Estimating Development Time
Estimating the time required to build an integration can be difficult, as it depends heavily on your existing architecture, team experience, and the desired depth of functionality. This guide provides a framework to help you create a more accurate and realistic project plan.
What Takes the Most Time?
While the actual coding is a significant part of the work, our experience shows that the following areas often consume the most development resources.
- Product Decisions: Before writing a line of code, you need to decide how the integration will function within your product. How will users initiate a sync (if it's not automatic)? How will you handle data conflicts? What does the UI look like? Answering these questions upfront is critical and time-consuming.
- Data Model Changes: This is often the largest technical hurdle. You will need to adapt your existing database schema to accommodate data from external systems. This can involve restructuring your organization hierarchy (i.e. classes, schools) or, more commonly, adding a way to store external identifiers (like the Edlink
id) for your users, classes, and other objects. - Existing Customer Migrations: If you have existing customers that you plan to move to an Edlink integration, you will need a strategy to map their current, manually-created data to the new, synced data from their LMS or SIS.
- Scope of Functionality: At risk of stating the obvious, the more you want the integration to do, the longer it will take. A simple SSO and rostering integration is far less complex than one that also includes deep integration with assignments and grade passback.
General Timelines
While every project is different, here are some rough estimates for a developer who has some prior experience with building integrations.
- 1-2 weeks for a simple integration (SSO + Roster Sync).
- 3-6 weeks for a more complex integration (SSO + Roster Sync + Assignments + Grade Passback).
These timelines assume that the necessary product decisions and data model changes have already been planned. Obviously, large data model changes and migrations may add significant time to the project.
Factors That Influence Your Timeline
Use these questions to refine your estimate:
- Have you built an integration before? If your team has experience with OAuth 2.0, processing webhooks, and syncing external data, the project will go much faster.
- Have you built more than one integration? If so, you've likely already developed an abstraction layer for handling external data (e.g., a polymorphic
external_identifierstable). This can be adapted for Edlink and significantly reduce development time. - Do you have an existing job scheduling system? If you already have a cron-type process and a worker architecture for running background tasks, you can leverage this for your roster syncs instead of building it from scratch.

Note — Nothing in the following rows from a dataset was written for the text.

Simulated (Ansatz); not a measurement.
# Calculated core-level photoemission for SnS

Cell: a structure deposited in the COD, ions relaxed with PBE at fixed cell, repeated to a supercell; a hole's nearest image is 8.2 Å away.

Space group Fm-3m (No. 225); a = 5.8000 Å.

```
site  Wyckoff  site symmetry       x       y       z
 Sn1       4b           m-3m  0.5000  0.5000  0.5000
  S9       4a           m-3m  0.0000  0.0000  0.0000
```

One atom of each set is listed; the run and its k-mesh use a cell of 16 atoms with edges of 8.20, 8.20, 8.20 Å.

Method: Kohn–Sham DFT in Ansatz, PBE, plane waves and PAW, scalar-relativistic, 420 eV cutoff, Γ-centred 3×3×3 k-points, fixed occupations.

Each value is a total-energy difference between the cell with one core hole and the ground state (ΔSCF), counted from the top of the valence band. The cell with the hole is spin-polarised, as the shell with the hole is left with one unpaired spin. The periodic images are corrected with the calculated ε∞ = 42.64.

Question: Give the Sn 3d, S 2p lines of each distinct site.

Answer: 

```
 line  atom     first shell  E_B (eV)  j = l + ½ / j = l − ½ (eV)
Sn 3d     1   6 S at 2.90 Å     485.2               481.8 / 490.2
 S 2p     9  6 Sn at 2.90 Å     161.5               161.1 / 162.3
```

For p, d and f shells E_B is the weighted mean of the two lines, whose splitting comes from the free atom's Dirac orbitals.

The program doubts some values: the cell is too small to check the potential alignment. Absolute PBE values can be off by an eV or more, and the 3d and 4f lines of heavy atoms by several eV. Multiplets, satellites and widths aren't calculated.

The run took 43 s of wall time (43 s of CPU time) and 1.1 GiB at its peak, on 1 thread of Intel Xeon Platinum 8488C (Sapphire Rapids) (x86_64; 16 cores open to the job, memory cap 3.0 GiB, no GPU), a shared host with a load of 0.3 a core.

- How large are your largest districts? A sync process that works for a 1,000-student district may not scale to a 100,000-student district. Performance testing and optimization will be necessary for larger clients.
- How many districts do you plan to support? The more integrations you have, the more robust your scheduling, queuing, and monitoring systems will need to be.
- Will you provision data ahead of time or on-demand? A full, scheduled roster sync (ahead of time) is more complex initially but may be more robust and scalable, operationally. Fetching data on-demand via the User API as users log in is simpler but less suitable for admin-level features or analytics.
Assorted Best Practices
To avoid common pitfalls, we strongly recommend the following:
- Don't use email as a unique identifier. Email addresses can change and are not always guaranteed to be unique in the source system. Always use the Edlink
idfield to uniquely identify people, classes, schools, and other entities. - Soft-delete your data. People or class might temporarily disappear from the data feed due to an issue at the source, or a modification of Sharing Rules. Instead of permanently deleting the record from your database, mark it as "inactive." This prevents accidental data loss and allows for easier reconciliation on the next successful sync.
- Break your implementation into phases. A phased approach allows you to deliver value to your customers faster and reduces project risk. We recommend:
- Phase 1: SSO + Roster Sync. This is the foundation of most integrations and provides immediate value by simplifying login and user management.
- Phase 2: Assignments & Grade Passback. Once rostering is stable, you can build on top of it with more advanced coursework functionality.